The House could pass a farm bill in 24 hours if its leadership wanted to, Secretary of Agriculture Tom Vilsack told members of the National Association of State Departments of Agriculture in Des Moines, Iowa, Friday.
The House plans only eight working days this month before members head home to campaign for re-election, but Vilsack said there is still time to get a bill passed before the current law expires on September 30.
"I don't know why they don't work nine days, 10 days, 12 days or up to midnight September 30," he said.
Vilsack also said he thinks the bill would pass. That when a bill that affects rural and farm voters is actually placed before members of Congress, "very rarely would they say no," he said.
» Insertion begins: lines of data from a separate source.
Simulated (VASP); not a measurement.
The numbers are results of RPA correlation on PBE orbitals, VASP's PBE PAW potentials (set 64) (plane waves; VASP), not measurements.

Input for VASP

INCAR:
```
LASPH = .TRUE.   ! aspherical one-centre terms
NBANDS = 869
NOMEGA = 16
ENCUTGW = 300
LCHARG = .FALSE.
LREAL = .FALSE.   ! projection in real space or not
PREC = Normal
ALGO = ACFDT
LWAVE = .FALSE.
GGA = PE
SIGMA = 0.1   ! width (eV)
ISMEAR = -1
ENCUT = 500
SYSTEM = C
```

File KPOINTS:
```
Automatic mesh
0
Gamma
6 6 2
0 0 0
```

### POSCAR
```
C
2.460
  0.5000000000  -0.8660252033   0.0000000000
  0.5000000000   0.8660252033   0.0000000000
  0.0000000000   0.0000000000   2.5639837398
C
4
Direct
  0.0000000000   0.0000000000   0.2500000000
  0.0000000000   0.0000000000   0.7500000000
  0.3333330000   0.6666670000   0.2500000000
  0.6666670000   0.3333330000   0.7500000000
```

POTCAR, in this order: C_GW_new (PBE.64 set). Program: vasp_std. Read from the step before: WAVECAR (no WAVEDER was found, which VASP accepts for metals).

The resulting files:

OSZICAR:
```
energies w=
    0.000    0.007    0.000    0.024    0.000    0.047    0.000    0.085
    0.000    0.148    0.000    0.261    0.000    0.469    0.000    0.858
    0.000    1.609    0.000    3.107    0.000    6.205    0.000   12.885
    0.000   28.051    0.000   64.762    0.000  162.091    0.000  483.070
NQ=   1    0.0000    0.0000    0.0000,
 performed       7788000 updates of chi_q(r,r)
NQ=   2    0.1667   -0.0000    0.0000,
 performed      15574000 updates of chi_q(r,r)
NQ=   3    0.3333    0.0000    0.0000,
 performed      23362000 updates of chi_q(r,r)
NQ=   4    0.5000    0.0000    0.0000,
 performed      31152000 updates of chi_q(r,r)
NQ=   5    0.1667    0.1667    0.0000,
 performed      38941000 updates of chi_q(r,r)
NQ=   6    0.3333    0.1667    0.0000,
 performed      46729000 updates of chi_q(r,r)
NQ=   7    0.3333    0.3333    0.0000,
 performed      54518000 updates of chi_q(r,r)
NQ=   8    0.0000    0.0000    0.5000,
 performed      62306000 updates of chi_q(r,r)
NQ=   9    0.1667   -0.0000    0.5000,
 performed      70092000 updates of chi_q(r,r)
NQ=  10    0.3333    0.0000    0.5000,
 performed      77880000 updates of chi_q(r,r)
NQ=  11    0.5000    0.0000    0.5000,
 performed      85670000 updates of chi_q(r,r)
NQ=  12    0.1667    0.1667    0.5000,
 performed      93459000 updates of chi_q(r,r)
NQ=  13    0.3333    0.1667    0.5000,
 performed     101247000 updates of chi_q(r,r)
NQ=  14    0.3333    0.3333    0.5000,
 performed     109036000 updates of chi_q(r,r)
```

Spending on nutrition programs is considered an obstacle to House passage of the bill, with many Democrats opposing the $16 billion that would be cut over the next 10 years and with some Republicans on the ag committee wanting to double those cuts. And the Senate's already-passed farm bill trims $4 billion. "Clearly it's a difference that could be worked out in a conference committee," Vilsack said.
The conference committee made up of leaders of ag committees from both the House and Senate likely would not meet after the farm law expires, former Agriculture Committee Chairman Tom Harkin said earlier this week, and the job of putting a final bill together would probably take place after the November elections.
Many parts of the farm bill would continue for a while after the law expires at the end of this month, but Vilsack outlined several programs that would stop immediately:
--support for dairy farms, which are being hit hard by rising feed prices caused by the drought.
--signup for the conservation reserve program would be in limbo, although spending for major conservation programs, including EQIP (Environmental Quality Incentives Program) would continue.
--the Market Access Program, which helps finance export promotion, would stop. Other competitors like Canada and Australia won't suspend their promotion, Vilsack said. "You know how difficult it would be to get that market share back," Vilsack told state agriculture officials.
--due to lack of certainty about next year's farm programs, some farmers, especially beginning farmers, may have trouble getting financing for next year
Vilsack praised a bipartisan effort to petition the House leadership to hold a vote on the farm bill and said he will work until September 30 to get a bill passed.
"This isn't a time to play Russian roulette with the rural economy," he told Agriculture.com later during a press conference.
The discharge petition filed by Representative Bruce Braley (D-IA), had more than 50 signatures on Friday.